Alba wine tours unwind on the lowest slopes of the Langhe hills, south of the Tanaro river. Nebbiolo used for Barolo or Barbaresco is taking most of the land facing southeast (better exposure). Other varietals, along with hazelnut crops, can be grown on hillsides facing northwest.
In fact, Alba wine tours can feature many other grapes such as Dolcetto (local everyday red wine), Barbera d’Alba, Arneis (local white grape, great with starters), Favorita, and others.
On a wine tasting near Alba, one can often try Nebbiolo d’Alba and Langhe Nebbiolo which are two wines made from Nebbiolo. Both are made from grapes grown outside the area of production of Barolo and Barbaresco wines. The only difference is that Nebbiolo d’Alba comes from a larger zone (both Langhe and Roero hills), while the Langhe Nebbiolo requires vineyards located south of the Tanaro river only.
Barolo vs. Barbaresco – the Best Nebbiolo Wine Tour
One of the best Nebbiolo wine tours in Piedmont focuses on the comparison of Barolo vs. Barbaresco, two different wines both made from 100% Nebbiolo grape.
Barolo is a village situated west of Alba. The wine of the same name can be produced in a defined zone of eleven villages only, where Barolo is the one in the middle. Getting from Alba to Barolo takes about 20 minutes by car.

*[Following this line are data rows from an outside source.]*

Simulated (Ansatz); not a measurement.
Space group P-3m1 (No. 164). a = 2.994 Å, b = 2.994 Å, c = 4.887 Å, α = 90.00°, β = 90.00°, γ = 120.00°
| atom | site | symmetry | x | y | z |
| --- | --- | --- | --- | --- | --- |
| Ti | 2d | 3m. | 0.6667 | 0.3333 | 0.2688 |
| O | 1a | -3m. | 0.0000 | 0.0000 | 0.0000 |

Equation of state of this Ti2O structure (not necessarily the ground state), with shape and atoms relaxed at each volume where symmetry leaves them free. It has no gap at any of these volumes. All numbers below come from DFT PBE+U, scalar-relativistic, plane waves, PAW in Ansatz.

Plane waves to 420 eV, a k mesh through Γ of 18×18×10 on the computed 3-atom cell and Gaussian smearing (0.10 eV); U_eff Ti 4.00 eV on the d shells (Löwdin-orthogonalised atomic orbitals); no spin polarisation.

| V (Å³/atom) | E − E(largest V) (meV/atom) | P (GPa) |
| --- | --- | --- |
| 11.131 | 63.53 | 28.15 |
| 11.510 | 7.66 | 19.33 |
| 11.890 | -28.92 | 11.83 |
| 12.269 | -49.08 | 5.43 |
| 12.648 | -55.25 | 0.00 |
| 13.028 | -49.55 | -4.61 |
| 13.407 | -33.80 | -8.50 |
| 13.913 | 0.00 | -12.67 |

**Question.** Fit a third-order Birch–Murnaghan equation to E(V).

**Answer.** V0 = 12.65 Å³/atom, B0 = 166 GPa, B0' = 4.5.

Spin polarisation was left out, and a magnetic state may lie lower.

On the contrary, Barbaresco is a village east of Alba. The Barbaresco wine is obtained from grapes grown in the area facing the Tanaro river, among the villages of Barbaresco, Neive, and Treiso. On top of that, a small part of the outskirt of Alba is also part of that zone. From Alba to Barbaresco it takes approximately 20 minutes or less by car.
Origins of Barolo and Barbaresco wines
The Nebbiolo has been grown in the area for centuries and it is a historical wine of Piedmont. In the mid-nineteenth century Juliette Colbert, the French wife of the last Marquis of Barolo, shared in the area her knowledge of aging wine in wooden barrels.
At first, most of the production of aged Nebbiolo wine coming from the vineyards surrounding Alba was called Barolo. Then, by the end of the nineteenth century, prominent wine expert Domizio Cavazza noticed substantial differences in Barbaresco’s soil composition. Moreover, he studied the microclimate of Barbaresco’s hills which are shaped naturally like amphitheaters, and open toward the Tanaro river.
Therefore, local farmers gathered together and started to name their wine after Barbaresco village.
Both Barolo and Barbaresco wines gained the DOCG appellation in 1980.
Barolo and Barbaresco wine tastings
Barolo is locally called the “king” of wines” (because of its full-body structure). Barbaresco, on the other side, is referred to as the queen of wines, because of its elegant approach.
Barolo was also known as “the wine of the king” due to its popularity among the House of Savoy. In particular, King Carlo Alberto fell in love with this wine since the very first bottles were aged.
The distinctive character of Barolo wine is in its structure. It expresses a complex bouquet of great longevity, set to develop and improve over time.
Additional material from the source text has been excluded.